In what could be his final CES keynote for a while, Gates shows off gadgets and touts deal with NBC to jointly run Olympic site. Photos: Gates' last call? Video: Gates' keynote at CES

LAS VEGAS--Bill Gates may be stepping away from full-time work later this year, but he still has a few things he wants to show off.

In his annual Consumer Electronics Show address, the Microsoft chairman demonstrated a slew of fashionable PCs, and touted the role of computing interfaces like speech and touch, as well as announced a partnership with NBC to jointly run the site for the Olympics.

"This is my last (CES) keynote," Gates told the audience, noting that this is the first time since he was 17 that he doesn't have a full-time job at Microsoft. "What do you do on your last day?" he asked.

Gates, who is at Microsoft later this year, also used the speech to note that his software company has now shipped 100 million copies of Windows Vista.

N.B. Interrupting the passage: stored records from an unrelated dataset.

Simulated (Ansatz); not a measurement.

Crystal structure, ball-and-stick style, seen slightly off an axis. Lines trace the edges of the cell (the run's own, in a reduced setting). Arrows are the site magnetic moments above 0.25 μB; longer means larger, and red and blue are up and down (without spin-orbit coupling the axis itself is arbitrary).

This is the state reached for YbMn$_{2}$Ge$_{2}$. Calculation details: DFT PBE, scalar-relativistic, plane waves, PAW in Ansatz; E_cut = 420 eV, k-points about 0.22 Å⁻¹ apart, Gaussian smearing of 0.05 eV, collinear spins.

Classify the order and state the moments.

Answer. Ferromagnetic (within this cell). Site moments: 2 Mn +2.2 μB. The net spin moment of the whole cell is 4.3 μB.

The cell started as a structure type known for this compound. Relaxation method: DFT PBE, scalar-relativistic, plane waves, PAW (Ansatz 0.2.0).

He said that getting so many Vista PCs out will make the platform more attractive. "That's a very significant milestone for application development and specialized hardware work."

In a deal finalized just before the keynote, meanwhile, Microsoft has signed on BT Group as the first company to use the Xbox 360 as an IPTV set-top box. Gates announced plans for the game console to act as a set-top box at last year's CES.

BT Vision, which combines gaming and Microsoft's Mediaroom IPTV service, will be available to customers in the middle of 2008, Microsoft said.

Gates' CES address has become an annual tradition, a sort of tech industry State of the Union, though this may well be his last year for some time.

The annual event is Microsoft's opportunity to lay out its vision of where technology is headed and make the case for its approach, as contrasted with that of rivals such as Apple and Sony.

Not all of the products touted by Gates, however, have become smash hits. Past keynote addresses have introduced Tablet PCs and various digital household objects that have yet to become mainstream.

Last year, Gates used his appearance to show, among other things, Windows Home Server.

This year, Gates' most notable gadget is a "mobile navigator" that can be used to point at a person or place, and get more information. The software powering the technology exists within Microsoft's research labs, but Gates doesn't see this device coming to market as a standalone product. Rather, some of these capabilities are likely to find their way into other gadgets, such as cameras and phones.

In the more near-term realm, Microsoft said Samsung will start offering an adapter that lets its flat-screen TVs act as Media Center extenders. That lets the TVs show videos, pictures, and music stored on a Vista PC in another room.

As for PCs, Microsoft plans to show off a new Lamborghini laptop from Asus, as well as consumer laptop line, which includes a model that uses flash memory rather than a hard drive for storage.

Bill Gates and Slash
Credit: Corinne Schulze/CNET News.com
Guns N' Roses guitarist Slash plays the part
of Gates' Guitar Hero ringer.

Gates also showed off the role that speech and touch will play in the future. Microsoft has a new concept application for its Surface computer that shows how the product can tie into Windows Live services and other devices.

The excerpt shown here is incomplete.